We use the rjpeg format. We find that the value of the reflectance map generated after splicing is inconsistent with the value read in FLIR tools by the original rjpeg format, and there is a deviation of 2-3 ℃. After extraction, the value read from TIF file in converted folder is consistent with that in FLIR tools. What is the reason for this? Is there any change in the value during splicing? Is there any solution? Please Help！
Did you mean “inconsistent” After extraction, the value read from TIF file in the converted folder is consistent with that in FLIR tools.? Can you give me a screenshot showing the difference? Pix4DMapper uses a FLIR SDK that converts the rjpeg images (using the radiometric information from the rjpeg) into tif and uses them for further processing. When the final reflectance map is generated, each pixel is a weighted average of all the overlapping images containing the same pixel.
As shown in the figure
The original image was read at a temperature of 9.0
The pixel value of the extracted image is also 9.0
The pixel value of the corresponding position after splicing is 7.9
The final map Pix4dmapper generates will have a different value. This is because the value of each pixel is obtained as a weighted average of the pixels in the original images that correspond to this particular pixel. There might be some images containing that pixel which has a different temperature value.
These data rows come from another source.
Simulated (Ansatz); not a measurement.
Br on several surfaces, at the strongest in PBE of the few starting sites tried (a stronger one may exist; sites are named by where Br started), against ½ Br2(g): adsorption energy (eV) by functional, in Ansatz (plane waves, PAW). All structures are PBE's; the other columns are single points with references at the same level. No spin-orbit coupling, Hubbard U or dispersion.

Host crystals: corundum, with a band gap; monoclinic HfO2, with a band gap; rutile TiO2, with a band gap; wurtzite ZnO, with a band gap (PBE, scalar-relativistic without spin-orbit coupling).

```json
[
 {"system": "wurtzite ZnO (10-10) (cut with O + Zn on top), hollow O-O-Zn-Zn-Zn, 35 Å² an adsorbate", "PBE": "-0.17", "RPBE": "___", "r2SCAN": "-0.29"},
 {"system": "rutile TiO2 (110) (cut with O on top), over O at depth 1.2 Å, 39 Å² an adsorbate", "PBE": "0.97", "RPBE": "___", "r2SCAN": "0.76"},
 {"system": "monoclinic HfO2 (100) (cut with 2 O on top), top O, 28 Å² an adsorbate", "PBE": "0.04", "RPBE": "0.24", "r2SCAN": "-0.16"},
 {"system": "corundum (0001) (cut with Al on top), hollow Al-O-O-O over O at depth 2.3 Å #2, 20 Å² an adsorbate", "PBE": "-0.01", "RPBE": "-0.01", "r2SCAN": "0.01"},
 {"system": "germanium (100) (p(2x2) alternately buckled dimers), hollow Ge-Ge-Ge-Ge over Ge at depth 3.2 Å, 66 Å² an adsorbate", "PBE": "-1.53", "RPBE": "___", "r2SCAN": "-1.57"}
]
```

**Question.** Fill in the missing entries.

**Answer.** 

What method is used for this weighted average? How to calculate the weight, or directly use the average value
I found that there was a significant difference in temperature between one band and the next.
For example, in the following two pictures, the first one was taken at 10:13:09 and the other was taken at 10:13:51. However, the temperature of the latter one is much lower than that of the previous one. In principle, it should be higher than the previous one, and it won’t be so different. Is it my improper use of the camera?
It might happen if the camera has not been calibrated in a long time. I think this part from our thermal article might give you an answer:
How to fix the discontinuities of thermal intensity between consecutive images?
If the temperature seems to drift with time, this is due to the characteristics of the camera (usually uncooled cameras exhibit this behavior) and this cannot be corrected by software. The camera provides an automated way to recalibrate the intensity, usually by taking a picture with the shutter closed. What happens is that the thermal image of a surface having uniform temperature is not itself uniform: it might rather show patterns, peculiar of a specific camera, and highly variable in time.
Check with the camera manufacturer for more details.
For weighted average, one of the parameters for the weight is the distance of the center of the camera from the pixel/object.